If I take driverB - driverA that will give me the vector from A to B in driver space. driver(-25, 0.0 -40.6) and he is trying to line that up with the world space vector from A to B which is world(50, 0, 0)
I will admit to being slightly lost and currently rambling about numbers and positions that are known, trying to find a way to use some other mathematical function to get from what the driver knows to where the driver IS.
My line of thought is something along the lines of this, we have a triangle, in the world space we see this as reference point A, to reference point B to driver. world(50, 0, 0) to world(100, 0, 0) to world(30, 0, 40). The driver also sees a triangle, but it currently exists in driver space as follows: driver(25, 0, 40) to driver(0, 0, -80.6) to driver (0, 0, 0). Since the driver has the vector from reference point A to reference point B in both world and driver space, he should be able to figure out his position in world space. Lets see trigonometry....
Getting the angle between worldAtoB and driverAtoB is going to be easy and critical. The question then is what to do with that angle, and my brain isn't connecting dots.
With just a moment (20 minutes) break I figured it out. So the angle between worldAtoB and driverAtoB is 122 degrees, which makes perfect sense given my diagram. If we then find the vector that is 122 degrees from the vector (driverB to driver) and subtract it from worldB, the result will be the drivers position in world space. I didn't quite follow what I just said but...
driverB to driver = (0, 0, 80.6)
It is not negative here because the direction is not driver to point B in driver space, it is from point B to driver in driver space
The vector which is 122 degrees from this is: (0 * cos(122) + 80.6 * sin(122), 0, -0 * sin(122) + 80.6 * cos(122)
cos(122) = -0.530, sin(122) = 0.848
which is: (68.3, 0, -42.7)
This added to worldB (0, 0, 100) should give us... (something failed in my logic...) (68.3, 0, 57.3)
which is obviously not where we expect the driver I suspect something is only slightly wrong with my rotation vector...
I've decided to try using driverA to driver instead of driverB only because driverB has a special case consideration above where x is 0. The following also only solves the position in 2D space, so I may need to just bite the bullet and multiply the vector from driverA to driver by the drivers local coordinate matrix... (Grabbed directly from LFS and something I was trying to avoid, but I currently see no way to avoid that and accurately compute this while including the dimension of height). Ignoring height...
driverA to driver = (-25, 0, -40)
(Again negative of driverA since it points back to the driver)
(-25 * cos(122) + -40 * sin(122), 0, --25 * sin(122) + -40 * cos(122)
13.25 + -33.92, 0, 21.2 + 21.2 = (-20.67, 0, 42.4)
(-20.67, 0, 42.4) + worldA(50, 0, 0) = (29.33, 0, 42.4) Which is within expectations given my estimation above of the driverToA vector in driver space...

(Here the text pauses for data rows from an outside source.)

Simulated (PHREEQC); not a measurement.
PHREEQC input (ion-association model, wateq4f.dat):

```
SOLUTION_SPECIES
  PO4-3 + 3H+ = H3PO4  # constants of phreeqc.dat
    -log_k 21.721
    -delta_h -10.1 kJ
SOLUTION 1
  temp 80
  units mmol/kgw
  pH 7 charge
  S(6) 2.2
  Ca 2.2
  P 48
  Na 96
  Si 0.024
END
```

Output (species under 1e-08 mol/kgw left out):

But now I'm a little confused because that didn't work for driverB to driver?? I believe it has some reason to do with the stupidity of -Z being the forward direction, however negating the Z in driverA to driver worked flawlessly, if I instead take driver to driverB and run it through then add it I will get (-68.3, 0, 42.7), and add that to worldB(100, 0, 0) is (31.8, 0, 42.7) which is again in the acceptable range of error due to my estimations. I am a little unsure why the vector (driverA to driver) works but the vector (driverB to driver) needs to be negated, I can only assume I didn't negate a Z when I should have.
I may come back to solving this but as said in the notes, I may just leave it in world space, still with estimated world space directions and distances as it would be a severe pain to compute in the third dimension... Ultimately I'd like the driver to have all information from within driver space,so I may give it an attempt at least.
Note 1: This is where I learn that although the driver currently only knows the distance and direction, he currently knows the direction in world space. Which means finding his world position is a matter of taking the reference point position, and moving backwards along that direction by the estimated distance. Initially I planned that the driver would only have knowledge of the direction
in driver space.
Meaning if the driver saw a cone 50 meters in front of him, regardless the direction he is facing, the direction would be (0, 0, -1) and a distance of 50m And if he saw a cone 25 meters to the right and 25 meters forward, he would then know the direction as (~0.707, 0, -0.707) and a distance of ~35m.
I'm not sure this matters in the big picture of things, but I am going to attempt to figure that out, if it breaks the prediction unit, I may leave it as it is. Back to how I would compute it if the direction were in the right space...
Note 2: I did manage to get these into the driver space and as I predicted, this breaks the prediction unit completely. Worse than I was expect, it was obvious to me that the prediction unit would then visualize the cars movement always along (nearly) the world z since the visualization is rendered world space, but I didn't expect it to break the reported speed. I may change this up a little so the prediction unit runs using the "estimated world space positions" that the visual sensor uses. Which means storing this estimated position into the drivers memory unit. Which is probably an overall optimization because it will be a bit computational...
Note 3: Sorry this one got really technical, maybe someone sees the mistake I did with driverB to driver, but this post was written as I figured out how, by hand and thought, to compute the drivers world position only given driver space information and two world points.
.